Music Review: Gutter Rainbows by Talib Kweli
Talib Kweli is one of those artists who manages to be both within and outside hip-hop mainstream awareness. His name is widely known, but he’s better known for his collaborations: he’s laid down verses for The Roots, Kanye West and DANGERDOOM amongst others, and is one half of Black Star and Reflection Eternal. His gifts on the mic have spread his name far and wide, but his own work remains lesser known. 2002 début Quality aside, his solo albums are far from household, and while most hip-hop fans recognise his delivery and voice, they’re not always aware of the man behind the mic. With Gutter Rainbows, Kweli’s first solo album in four years, he’s looking to spread his name and his game further afield.
Gutter Rainbows – whose name relates to both oil slicks on curb-sides and offers a nice metaphor for rags-to-riches struggle – has a lot to recommend it. Any rapper who can work “Kurt Vonnegut” and “Ramadan” into a single verse clearly knows how to flow, and the scope of Kweli’s rhymes encompasses everything from classic MC putdowns to sharp, relevant hooks, with a myriad of clever pop culture references thrown in for good measure. The flow is effortless at times, spilling off Kweli’s tongue like lyrical honey, able to be percussive or freeform or both depending on which mood he’s in.

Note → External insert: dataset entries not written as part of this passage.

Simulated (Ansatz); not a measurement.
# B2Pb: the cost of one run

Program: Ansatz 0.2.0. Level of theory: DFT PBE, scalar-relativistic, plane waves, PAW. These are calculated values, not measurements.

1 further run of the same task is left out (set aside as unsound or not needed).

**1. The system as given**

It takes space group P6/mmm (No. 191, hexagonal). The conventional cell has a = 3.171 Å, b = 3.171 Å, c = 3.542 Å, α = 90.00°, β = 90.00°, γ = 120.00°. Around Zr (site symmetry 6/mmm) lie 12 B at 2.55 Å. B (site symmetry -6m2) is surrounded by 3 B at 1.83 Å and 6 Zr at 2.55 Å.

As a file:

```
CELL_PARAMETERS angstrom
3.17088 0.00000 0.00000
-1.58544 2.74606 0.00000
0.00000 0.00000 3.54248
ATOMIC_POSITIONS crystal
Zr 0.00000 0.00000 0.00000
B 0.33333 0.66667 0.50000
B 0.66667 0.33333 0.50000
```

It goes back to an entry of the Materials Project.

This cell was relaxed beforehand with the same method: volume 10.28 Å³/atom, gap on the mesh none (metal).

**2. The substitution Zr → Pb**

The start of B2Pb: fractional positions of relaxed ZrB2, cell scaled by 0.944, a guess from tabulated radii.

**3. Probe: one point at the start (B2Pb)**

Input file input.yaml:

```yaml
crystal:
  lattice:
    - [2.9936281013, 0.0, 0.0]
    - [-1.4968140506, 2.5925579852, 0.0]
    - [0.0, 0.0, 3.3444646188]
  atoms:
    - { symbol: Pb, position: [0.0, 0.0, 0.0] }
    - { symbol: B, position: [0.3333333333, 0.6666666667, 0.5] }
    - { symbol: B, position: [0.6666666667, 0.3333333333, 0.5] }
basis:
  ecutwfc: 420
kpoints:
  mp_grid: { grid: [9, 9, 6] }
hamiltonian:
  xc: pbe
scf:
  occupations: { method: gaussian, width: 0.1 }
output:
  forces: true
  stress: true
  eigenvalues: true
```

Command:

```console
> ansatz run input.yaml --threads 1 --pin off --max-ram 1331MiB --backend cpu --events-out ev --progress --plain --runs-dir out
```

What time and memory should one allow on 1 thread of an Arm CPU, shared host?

Opening track After The Rain is a slow intro number, mixing spoken-word dialogue over a slow, melodic backing, but when title track Gutter Rainbows kicks in, the album changes into a more hook and beat-driven style. It’s refreshing to hear a rapper refrain from lazily sampling on every track, which is becoming worryingly commonplace, and have enough faith in his delivery and rhymes to let them carry the album. Gutter Rainbows does use samples on occasion – The Noisettes on So Low, Beastie Boys on I’m On One – but in general Kweli’s music is originally composed, which both increases the impact of the samples when they’re used and forces you to pay attention to his words rather than waiting for a sample-heavy chorus. Despite being his senior, both in experience and in age, Talib’s desire to avoid samples and focus on composition will remind many of Lupe Fiasco’s The Cool, which remains a contemporary benchmark for this kind of hip-hop.
Yet Gutter Rainbows doesn’t quite live up to its early promise. Some of the beats, which Kweli has so admirably highlighted, feel a little recycled – Palookas and Tater Tot – and even some great delivery can’t elevate these above the ordinary. The album flies out of the blocks, the first five or six tracks vary from good to excellent, but the pace of the record slows as it goes on. ‘Palookas’ features a couple of inventive putdowns – “You ain’t got a verse better than my worst one/You vs. me? A .50 cal versus a squirt gun” – but stutters too often, the beat dropping out for punches that don’t come. The well-meaning Friends & Family strays the wrong side of sweet with its cutesy chorus – “Nothing else matters more than friends and family” – and innumerable shout-outs, and Uh Oh never catches fire.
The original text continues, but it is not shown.